Nasa to launch Lucy probe to investigate Jupiter asteroids

Lucy will become the first solar-powered spacecraft to venture so far from the Sun. PHOTO: REUTERS

WASHINGTON (AFP) - The United States' National Aeronautics and Space Administration (NASA) was set on Saturday (Oct 16) to launch a spacecraft called Lucy on a 12-year mission to explore for the first time a group of rocky bodies known as the Jupiter Trojan asteroids, gathering new insights into the solar system's formation.

The Atlas V rocket responsible for propelling the probe was scheduled to take off on Saturday at 5.34am local time (5.34pm Singapore time) from Cape Canaveral.

Named after an ancient fossil of a pre-human ancestor, Lucy will become the first solar-powered spacecraft to venture so far from the Sun, and will observe more asteroids than any probe before it - eight in all.

Additionally, Lucy will make three Earth flybys for gravity assists, making it the first spacecraft to return to our planet's vicinity from the outer solar system.
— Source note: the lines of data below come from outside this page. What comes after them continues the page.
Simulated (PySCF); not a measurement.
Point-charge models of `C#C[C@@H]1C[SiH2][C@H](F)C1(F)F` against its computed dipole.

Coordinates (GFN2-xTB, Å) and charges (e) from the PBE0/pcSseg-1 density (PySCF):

"Each one of those asteroids, each one of those pristine samples, provide a part of the story of the solar system, the story of us," Mr Thomas Zurbuchen, associate administrator of Nasa's Science Mission, told reporters on a call.

Lucy's first encounter will be in 2025 with asteroid Donaldjohanson in the Main Belt, between Mars and Jupiter. The body is named for the discoverer of the Lucy fossil.

Between 2027 and 2033, it will encounter seven Trojan asteroids - five in the swarm that leads Jupiter, and two in the swarm that trails the gas giant.

The largest of them is about 95km in diameter.

Lucy will fly by its target objects within 400km of their surfaces, and use its onboard instruments and large antenna to investigate their geology, including composition, mass, density and volume.

The Jupiter Trojan asteroids, thought to number well over 7,000, are leftover raw materials from the formation of our system's giant planets - Jupiter, Saturn, Uranus and Neptune.

Scientists believe they hold vital clues about the composition and physical conditions in the protoplanetary disk from which all the Sun's planets, including Earth, formed.

They are broadly grouped into two swarms - the leading swarm is one-sixth a lap ahead of Jupiter while the trailing swarm is one-sixth behind.

"One of the really surprising things about the Trojans, when we started to study them from the ground, is how different they are from one another, particularly with their colours," said Dr Hal Levison, the mission's key scientist.

Some are grey, while others are red - with the differences indicating how far away from the Sun they might have formed before assuming their present trajectory.

Lucy the fossil was discovered in Ethiopia in 1974 and helped shed light on human evolution. The space mission's name was chosen with the hope that it will shed light on the solar system's evolution.

The paleoanthropologists who discovered the hominin remains named her after the Beatles' song Lucy In The Sky With Diamonds which they were playing loudly at the expedition camp.

Lucy the probe will in fact be carrying a diamond beam splitter into the sky - the Lucy Thermal Emission Spectrometer, which detects far infrared radiation, to map asteroid surface temperatures.

By measuring the temperature at different times of day, the team can deduce physical properties such as how much dust, sand or rock is present.